“Been there, done that!”
Berlin’s Naked Ambition
Our shy author forces himself to find out: What’s all this fuss about “textile-free” spas?
“Please leave clothing and electronics in your locker. We are a textile-free environment.”
I took my key and headed inside Vabali Spa, a peaceful oasis in the heart of Berlin. Moments earlier, I was munching on wurst and sipping lager at a beer garden. Now, I was wearing a towel around hundreds of people in various stages of undress—and I was about to lose the towel myself.

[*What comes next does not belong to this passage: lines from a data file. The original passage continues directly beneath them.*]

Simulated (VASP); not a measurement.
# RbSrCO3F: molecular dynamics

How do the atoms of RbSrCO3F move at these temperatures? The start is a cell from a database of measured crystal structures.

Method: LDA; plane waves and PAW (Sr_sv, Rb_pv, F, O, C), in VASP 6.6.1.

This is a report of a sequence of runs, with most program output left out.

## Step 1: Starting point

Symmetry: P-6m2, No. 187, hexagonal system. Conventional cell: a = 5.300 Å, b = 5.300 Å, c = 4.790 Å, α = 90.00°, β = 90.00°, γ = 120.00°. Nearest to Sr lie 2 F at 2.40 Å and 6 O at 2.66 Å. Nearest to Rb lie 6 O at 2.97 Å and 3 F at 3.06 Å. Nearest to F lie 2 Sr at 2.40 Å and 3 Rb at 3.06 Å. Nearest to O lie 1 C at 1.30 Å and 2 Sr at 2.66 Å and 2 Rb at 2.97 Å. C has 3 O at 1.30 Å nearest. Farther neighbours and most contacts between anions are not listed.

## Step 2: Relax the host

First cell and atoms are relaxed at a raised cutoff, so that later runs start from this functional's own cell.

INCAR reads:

That’s a nerve-wracking experience for an American. One of our primary techniques to conquer our fears of, say, public speaking, is to imagine everyone in the room naked. Nobody ever says, “Hey, imagine yourself naked.” It’s against every impulse of our puritanical brains. Hell, I need a pocket to shove my hands into. What if someone can’t keep their eyes off a mole or ribs or chest or . . . anything else?
Europeans scoff at our squeamishness. Thermal baths have a long history across the continent, with visitors embracing the healing properties of water and nature. The Gesúndbrunnen (health spring) gained popularity in Germany in the late 18th century. Locals also frequented spas and baths for their social value, akin to a coffee shop or salon. One historical recounting notes spas were where “nobility and the bourgeoisie could interact on an equal footing.”
It turns out that three weeks of using Duolingo does not teach enough German to navigate a spa. In times of confusion, I often look at other people who seem to know what they’re doing. That’s harder to manage when those people are naked.
Still, my glances paid off. Remove your sandals and sit on your towel in the scented saunas. Did someone shudder when they entered a water basin? That’s an ice bath.
I saw a couple enjoying a heated foot massage, which sounded great after a long day of walking. I picked up the nozzle and aimed at the basin. Within seconds, the nozzle overpowered me, water spraying across the floor. I booked it out of there.
As I ventured between areas, I marveled at the variety of attendees. I swam laps in a pool next to a man in his sixties. A group of giggly twenty-somethings chatted beside me in a hot tub. I joined a parade of people moving between shallow pools of hot and cold water.
Most saunas I entered had six or seven people in them, but the final room I visited was packed with about 50. A woman walked in and shut the sauna doors. She spoke rapidly in German, ending with, “Does anyone need English?”
My eyes darted around the room. Not a single hand rose. I contemplated my response. I could say, “Ja, Englisch, bitte” (thanks, Duolingo!) and have the entire room stare at me while I dripped in sweat.
I chose the opposite approach. My arm remained glued to my side.
The woman led a guided meditation, speaking soft German before walking around and waving incense. People began closing their eyes, so I followed suit. Periodically, I’d peek to check our eyes were still closed. Once, the instructor happened to be right in front of me. Hopefully, she thought I was reacting to the vibes.
Somewhere between 20 minutes and four hours later, the meditation ended. The cool night air hit me as I headed to the locker area. I breathed it in and finally realized: nobody was paying attention to me. What a wonderful feeling.
I pulled on my pants and bent over to tie my shoes. A dreadful rip sound ensued. After being stuffed in the locker, my clothes were rebelling.
Yet my rejuvenating experience inspired me to seize the day. I walked back home—massive hole in my pants—without a care in the world.